Before I go any further than the title into this topic I need to state a few things.
- I am only talking from personal experience I have done no formal study in this area.
- My actions online might be completely different to yours and I’m not saying I’m right (in fact I’m probably wrong).
- I do find the internet incredibly useful and I am not anti-internet nor am I saying you shouldn’t use it.
Over the past two or three years I have begun to realise how powerful the internet is and all the information it contains. I have also become (in my opinion) faster at using various techniques to find the information that I need. I am indeed a ‘lover of learning’ as my tagline says and so someone flicking through my search history would find questions about many things such as “How is Charles II related to the Tudors?” or “How do waves work?” to name a select few. But this thirst for information and its ease of accessibility can lead to a sense of entitlement regarding information.
I was reflecting several months ago on how quickly I can access the age and birthday of the queen or my latest favourite personality. Yet at the same time it is not so easy to find the birthday of my family and friends (for the ones I occasionally forget . . .). Yet what gives me the right to know everything about these famous people? Some might say that because they’re famous it’s okay knowing some things about them such as their age and birthday. But not everyone has a choice of becoming famous. Most royals are born into a family and they have little to no say in the information which is shared simply because of who their parents are.
It’s generally seen as a big no-no to know the birthdays, ages and children of people who aren’t your friends but when that person is a celebrity, those rules seem to be thrown out the window. Every second person seems impatient to find the latest detail about their favourite celebrity. Yet celebrities are still people who still should have a right to some privacy.

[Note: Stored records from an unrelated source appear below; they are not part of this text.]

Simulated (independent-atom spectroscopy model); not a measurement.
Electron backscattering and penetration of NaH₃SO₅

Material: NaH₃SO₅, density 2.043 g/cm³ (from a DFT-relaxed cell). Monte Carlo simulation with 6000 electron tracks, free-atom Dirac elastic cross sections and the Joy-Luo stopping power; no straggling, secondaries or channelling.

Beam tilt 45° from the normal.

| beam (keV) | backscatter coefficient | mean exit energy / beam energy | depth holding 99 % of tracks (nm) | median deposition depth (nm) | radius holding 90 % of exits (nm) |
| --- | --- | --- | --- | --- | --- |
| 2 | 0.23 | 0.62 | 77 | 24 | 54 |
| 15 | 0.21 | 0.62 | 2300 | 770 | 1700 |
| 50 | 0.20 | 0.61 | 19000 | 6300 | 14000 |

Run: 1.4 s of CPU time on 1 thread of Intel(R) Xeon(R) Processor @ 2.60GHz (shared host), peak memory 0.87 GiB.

Maybe next time before you run a search think about why you’re doing it. Do I really need to know the [insert topic here] of [insert person here]? Maybe you’ll find ‘Yes, I do.’ Or maybe you might think ‘No, I don’t. They’re a person like me and I can give them a little bit of privacy.’
Maybe I’ve been too over the top in what I’ve said and if that’s your opinion then, for you, I probably have. But for me, writing this article has made me wonder whether I can decrease my search history by giving some people privacy and not searching for information about their lives which is irrelevant to my life.